For more information, see Polyspace Support for MISRA C : 2012 Technical Corrigenda and Amendments.

MISRA C:2023 Support: Check for violations of concurrency-related rules

In R2025a, Polyspace supports these new rules that check for issues related to concurrency.

Rule or Directive	Description
`MISRA C:2023 Rule 2.8`	A project should not contain unused object definitions
`MISRA C:2023 Rule 7.6`	The small integer variants of the minimum-width integer constant macros shall not be used
`MISRA C:2023 Rule 9.6`	An initializer using chained designators shall not contain initializers without designators
`MISRA C:2023 Rule 11.10`	The `_Atomic` qualifier shall not be applied to the incomplete type void
`MISRA C:2023 Rule 12.6`	Structure and union members of atomic objects shall not be directly accessed
`MISRA C:2023 Rule 18.10`	Pointers to variably-modified array types shall not be used
`MISRA C:2023 Rule 21.25`	All memory synchronization operations shall be executed in sequentially consistent order
`MISRA C:2023 Rule 22.18`	Non-recursive mutexes shall not be recursively locked
`MISRA C:2023 Rule 22.13`	Thread objects, thread synchronization objects and thread-specific storage pointers shall have appropriate storage duration

For the full list of supported MISRA C:2023 rules and directives, see MISRA C :2023 Directives and Rules.

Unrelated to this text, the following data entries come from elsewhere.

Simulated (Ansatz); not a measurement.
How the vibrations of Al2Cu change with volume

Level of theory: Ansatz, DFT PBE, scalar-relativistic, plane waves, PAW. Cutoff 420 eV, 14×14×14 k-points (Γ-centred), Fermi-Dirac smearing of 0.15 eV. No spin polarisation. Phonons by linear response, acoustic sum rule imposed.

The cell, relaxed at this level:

CERT C Support: Check for additional recommendations

In R2025a, you can check for violations of these CERT C recommendations in addition to previously supported rules and recommendations.

CERT C Recommendations	Description	Polyspace Checker
EXP03-C	Do not assume the size of a structure is the sum of the sizes of its members	`CERT C: Rec. EXP03-C`
PRE04-C	Do not reuse a standard header file name	`CERT C: Rec. PRE04-C`
STR06-C	Do not assume that strtok() leaves the parse string unchanged	`CERT C: Rec. STR06-C`

For the complete list of supported CERT C rules and recommendations, see CERT C Rules and Recommendations.

CWE Support: Check for violation of additional CWE rules

In R2025a, Polyspace supports these additional Common Weakness Enumeration (CWE) coding rules.

CWE Rule	Description	Polyspace Checkers
CWE 89	Improper Neutralization of Special Elements used in an SQL Command ('SQL Injection')	`CWE Rule 89`
CWE 90	Improper Neutralization of Special Elements used in an LDAP Query ('LDAP Injection')	`CWE Rule 90`
CWE 99	Improper Control of Resource Identifiers ('Resource Injection')	`CWE Rule 99`
CWE 256	Plaintext storage of a password	`CWE Rule 256`

For all CWE rules supported with Polyspace Bug Finder, see Common Weakness Enumeration (CWE).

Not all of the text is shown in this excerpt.